Texas has provided generous state and local subsidies to projects ranging from manufacturing facilities in booming Austin and wind farms in central Texas to refineries on the coasts and financial companies in Dallas area. Samsung, for example, will receive at least $981 million for a chip manufacturing plant in a deal done in 2021 (excluding publicly funded infrastructure Samsung will benefit from).
Texas has a regressive tax code that means low-wage earners pay a higher percentage of their income on taxes than high-wage earners. Tesla and its billionaire CEO Elon Musk, for example, moved their residency to Texas to avoid paying income taxes. The state does not levy an income tax; instead, it has a tax on gross business receipts. At the state level, various subsidies exempt companies from paying taxes. Research and Development credits and exemptions cost the state over $500 million annually, and the Texas Enterprise Fund, a deal-closing fund, has provided grants ranging from $200,000 to $50 million. At the local level, subsidies are named after chapters in the state code: Chapter 313 abates school property taxes and Chapter 380/381 rebates various city and county taxes to companies.
Several agencies oversee Texas subsidies. The governor decides who gets money from the Texas Enterprise Fund and the Texas Economic Development Office manages grants. The Texas Comptroller of Public Accounts administers tax-based subsidies. Chapter 313 deals are approved by local school boards and the comptroller’s office. City and county governments approve Chapter 3180/381 deals. A private nonprofit, the Texas Economic Development Corporation (TxEDC), handles company recruitment.
When it comes to transparency, Chapter 313 offers some of the best transparency in the country among subsidy programs. The Comptroller posts to its website project details and outcomes as well as applications and advance notifications, which allows the public to know what deals are up for a vote. Chapter 380/381, by contrast, has no state-level transparency, and local disclosure of this program varies (Austin is good for example, while reporting is non-existent in Dallas).

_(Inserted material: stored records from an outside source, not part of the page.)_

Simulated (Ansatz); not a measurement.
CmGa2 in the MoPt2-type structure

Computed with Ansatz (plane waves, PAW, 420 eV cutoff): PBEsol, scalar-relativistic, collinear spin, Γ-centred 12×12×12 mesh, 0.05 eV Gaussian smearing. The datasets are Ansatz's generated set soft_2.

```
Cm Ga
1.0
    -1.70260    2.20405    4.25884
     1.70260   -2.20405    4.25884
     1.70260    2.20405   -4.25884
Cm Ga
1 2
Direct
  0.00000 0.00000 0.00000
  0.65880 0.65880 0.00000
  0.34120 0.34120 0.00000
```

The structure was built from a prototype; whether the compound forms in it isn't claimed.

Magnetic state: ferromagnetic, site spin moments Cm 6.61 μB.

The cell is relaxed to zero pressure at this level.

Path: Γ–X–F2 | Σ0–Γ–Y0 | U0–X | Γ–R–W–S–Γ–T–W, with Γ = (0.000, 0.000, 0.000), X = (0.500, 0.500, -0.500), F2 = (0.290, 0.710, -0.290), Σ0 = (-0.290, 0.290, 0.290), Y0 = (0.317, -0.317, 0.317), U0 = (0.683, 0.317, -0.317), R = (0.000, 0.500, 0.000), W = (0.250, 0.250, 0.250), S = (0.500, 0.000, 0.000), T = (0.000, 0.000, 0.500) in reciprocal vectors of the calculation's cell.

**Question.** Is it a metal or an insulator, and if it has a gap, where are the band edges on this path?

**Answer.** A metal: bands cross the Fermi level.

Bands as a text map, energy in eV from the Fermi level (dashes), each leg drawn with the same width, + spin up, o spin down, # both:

In 2020, Texas reported forgoing $1.2 billion in revenue to economic development tax abatement programs under GASB 77. This does not include the cost of forgone tax revenue due to the Chapter 313 program, which Tax Exemptions and Tax Incidence reports estimate to be at about $1 billion a year.
Grants and tax subsidies are evaluated by the Economic Incentive Oversight Board, a body composed of citizens appointed by various public officials. The board, however, lacks professional support staff, there is no schedule for subsidy evaluation, and as-of right-subsidies are exempt from review.